Where do we go from here? (Painted Dance Collective)

Painted Dance Collective

A non competitive studio space providing training opportunities for artistic and personal growth in Unama’ki/Cape Breton, NS.

Where do we go from here?

Community Project

Over the last two years we have been asking this question. Whether or not we ever had the answer didn’t change the fact that we did have to keep going. Keep making new decisions. Keep moving forward. We had to find a way to re-imagine and re-emerge after it felt like the world stopped. Within that was (still is) incredible struggle and loss. So how do we find the endurance to keep going? How do we grow around our grief?

This piece explores how collective awareness is fundamental to self awareness, using choreography that inspires individual decision-making within the group of dancers to create a visual for the idea. The ways in which we experience our surroundings, happenings, and communities, will affect how we individuate; in our identity, emotions, and choices. These experiences will activate us, challenge us, change us. Some of us will get lost, some of us won’t make it. The only thing for sure is that we go through it together.

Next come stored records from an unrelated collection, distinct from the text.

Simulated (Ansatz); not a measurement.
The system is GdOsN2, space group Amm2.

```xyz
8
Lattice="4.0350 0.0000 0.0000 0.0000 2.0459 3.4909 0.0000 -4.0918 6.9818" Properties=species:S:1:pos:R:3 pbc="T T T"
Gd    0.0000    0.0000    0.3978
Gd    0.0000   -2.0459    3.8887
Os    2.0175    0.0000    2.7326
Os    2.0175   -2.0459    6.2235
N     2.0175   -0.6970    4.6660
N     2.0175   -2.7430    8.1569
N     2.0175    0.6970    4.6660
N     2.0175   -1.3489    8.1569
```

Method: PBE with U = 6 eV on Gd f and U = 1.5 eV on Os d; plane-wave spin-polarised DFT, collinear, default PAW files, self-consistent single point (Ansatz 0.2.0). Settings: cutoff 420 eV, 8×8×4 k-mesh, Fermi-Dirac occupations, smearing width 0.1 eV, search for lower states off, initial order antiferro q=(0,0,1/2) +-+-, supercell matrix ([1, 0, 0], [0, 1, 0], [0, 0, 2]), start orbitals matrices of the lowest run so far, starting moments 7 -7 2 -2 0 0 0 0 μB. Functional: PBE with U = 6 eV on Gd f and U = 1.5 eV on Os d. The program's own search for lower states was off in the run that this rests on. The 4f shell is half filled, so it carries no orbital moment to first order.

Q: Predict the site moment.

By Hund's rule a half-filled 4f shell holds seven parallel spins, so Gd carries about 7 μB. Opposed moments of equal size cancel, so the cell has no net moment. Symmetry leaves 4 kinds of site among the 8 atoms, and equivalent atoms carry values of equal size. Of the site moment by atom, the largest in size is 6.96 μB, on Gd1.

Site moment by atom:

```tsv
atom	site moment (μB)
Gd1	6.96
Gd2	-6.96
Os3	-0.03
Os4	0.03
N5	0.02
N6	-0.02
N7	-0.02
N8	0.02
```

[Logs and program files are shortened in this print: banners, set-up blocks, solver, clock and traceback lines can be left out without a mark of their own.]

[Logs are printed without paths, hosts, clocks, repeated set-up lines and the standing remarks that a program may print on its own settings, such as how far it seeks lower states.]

Length of piece: ~20 minutes, Runs 6x every 40 minutes

Performance Times: 7:05pm 7:45pm 8:25pm 9:05pm 9:45pm 10:25pm

Join us in between sets for an all night dance party!

 

Land Acknowledgement

With construction still underway in Downtown Sydney, the festival will be hosted at Eltuek Arts Centre for this year. In line with Eltuek Arts Centre's land acknowledgment, we recognize that this festival occurs on the traditional and unceded ancestral territories of the Mi'kma'ki people.

Eymu'ti'k Unama'ki, newte'jk l'uiknek te'sikl Mi'kmawe'l maqamikal mna'q iknmuetumitl. Ula maqamikew wiaqwikasik Wantaqo'tie'l aqq I'lamatultimkewe'l Ankukamkewe'l Mi'kmaq aqq Eleke'wuti kisa'matultisnik 1726ek.

Eltuek Arts Centre is in Unama'ki, one of the seven traditional and unceded ancestral districts of the people of Mi'kma'ki. This territory is covered by the Treaties of Peace and Friendship which the Mi'kmaq first signed with the British Crown in 1726.

Ketu'-keknuite'tmek aqq kepmite'tmek ula tela'maiultimkip wjit maqamikew ta'n etekl mtmo'taqney. Ula tett, ula maqamikek, etl-lukutiek l'tunen aqq apoqntmnen apoqnmasimk aqq weliknamk Unama'ki.

We wish to recognize and honour this understanding of the lands on which we reside. It is from here, on these lands, that we work to create and support a culture of self-reliance and vibrancy on Unama'ki (Cape Breton Island).